When It Comes to Burning Photos, How Much Is Too Much?

Now that contest season is upon us, we are digging through the year’s work for the gems we hope have a chance of placing somewhere. I’ve noticed that many recent photojournalism contest winners feature such heavy burning around the edges that I’m reminded of photographs taken 30 or 40 years ago. Photographers defend the retouching by saying it “creates a mood” or “helps your eyes focus on the subject” or “gets rid of distracting elements.” But is the practice ethical?

One North Carolina photographer was told that it wasn’t, and he was stripped of his awards. Some of his images had such heavy burning that the background was black and the subjects looked like they had been cut out. But with others all he did was increase the saturation a little bit to help a sunset or fire.

So what is ethical? If you wouldn’t do it for the newspaper or magazine, is it acceptable to do it for a contest? Is it OK so long as you aren’t cloning anything in or out of the photograph? Or is it OK so long as it is obvious you burned the edges down, so the viewer will not be misled?

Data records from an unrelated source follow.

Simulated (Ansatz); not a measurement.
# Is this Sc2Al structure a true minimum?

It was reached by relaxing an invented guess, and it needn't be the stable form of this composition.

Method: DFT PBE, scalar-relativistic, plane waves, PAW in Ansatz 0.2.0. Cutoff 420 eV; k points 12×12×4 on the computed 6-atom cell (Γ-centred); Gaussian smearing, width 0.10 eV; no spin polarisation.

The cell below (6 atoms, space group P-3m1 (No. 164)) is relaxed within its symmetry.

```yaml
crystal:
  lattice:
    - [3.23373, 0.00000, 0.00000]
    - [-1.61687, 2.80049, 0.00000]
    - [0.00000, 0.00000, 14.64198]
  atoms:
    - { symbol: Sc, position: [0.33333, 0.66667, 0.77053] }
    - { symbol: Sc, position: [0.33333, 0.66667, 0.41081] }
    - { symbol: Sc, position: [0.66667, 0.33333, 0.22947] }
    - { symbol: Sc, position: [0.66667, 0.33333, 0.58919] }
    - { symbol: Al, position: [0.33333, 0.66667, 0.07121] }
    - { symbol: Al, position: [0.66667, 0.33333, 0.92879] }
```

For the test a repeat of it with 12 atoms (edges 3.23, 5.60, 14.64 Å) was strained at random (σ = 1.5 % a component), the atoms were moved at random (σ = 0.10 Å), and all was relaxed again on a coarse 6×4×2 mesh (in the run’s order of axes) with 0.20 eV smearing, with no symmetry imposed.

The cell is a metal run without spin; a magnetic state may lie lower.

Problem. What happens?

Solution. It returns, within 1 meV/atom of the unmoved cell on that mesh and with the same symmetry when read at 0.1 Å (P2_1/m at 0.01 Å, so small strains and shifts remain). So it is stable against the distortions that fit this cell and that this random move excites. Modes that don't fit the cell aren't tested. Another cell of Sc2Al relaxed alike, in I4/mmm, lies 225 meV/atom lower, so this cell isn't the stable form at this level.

Personally, I don’t mind a little burning around the edges or dodging of the highlights. But when I say “a little,” I mean it should not really be noticeable, because reality and truthfulness with photographs should be maintained at all times. If you create a beam of light into a room that wasn’t there, or create a dark halo around the subject, or burn one to almost black because the background is distracting, then you have crossed the line.

We each decide how far we are willing to go when toning a photograph, and for most of us that line is a result of our training or what we have seen our peers do. As we continue to see heavily burned photographs win contests, an increasing number of us are beginning to think it is not only OK, but necessary to win.

I suppose no one person can decide where the line is, but organizations like NPPA or Poynter have rules to define where that line is, as do most publications. The guidelines prohibit manipulation. The problem is that “manipulation” is not clearly defined in many cases, and many photojournalists have come to believe that burning — even heavily — is acceptable.

I think we should stay true to our profession. That means that if the photo looks unnatural, we’ve crossed the line — for the newspaper and for contests. There should not be different rules for one or the other, and judges should enforce those rules and not reward this kind of behavior.

If you are competing as a journalist, then your photographs should be honest. That means the moment should look the same in the photo as it did when you looked through the lens. Sometimes we have to dodge, burn, or add saturation because our exposures were not perfect. But I believe all of that should be done only so far as it helps the photo mirror reality.

Maybe this is just a trend coming back into style that will fade with the fashions in time. But heavy burning is manipulation, and I won’t do it. It feels wrong and, for me, that means it is wrong.

Where do you draw the line?

[tags]photography contests, photojournalism[/tags]

2 Responses to “When It Comes to Burning Photos, How Much Is Too Much?”

  1. I looked at his side by side and i just don't see a problem, except the first image... maybe. If you look at press awards from the 80s, there was so much burning - especially in fire images - and it won awards. Only now that the digital process is so good are we concerned. IMHO if the meaning or context of the image is changed, that is a serious ethical flaw. But if there is a bit of contrast or burning... isn't that just making a good print? So long as the context is the same, what's the real problem?

  2. You will notice the heavy burning on the first photo of the firemen because the background is turned black in that photo, but the other two are difficult to see. But that is part of the point. That state saw the firemen and then went looking for more examples, to make an example of him. In his defense, we are seeing more of this heavy burning appear in national and international contests and no one there has deemed it unethical so proving what he did was wrong is a difficult case.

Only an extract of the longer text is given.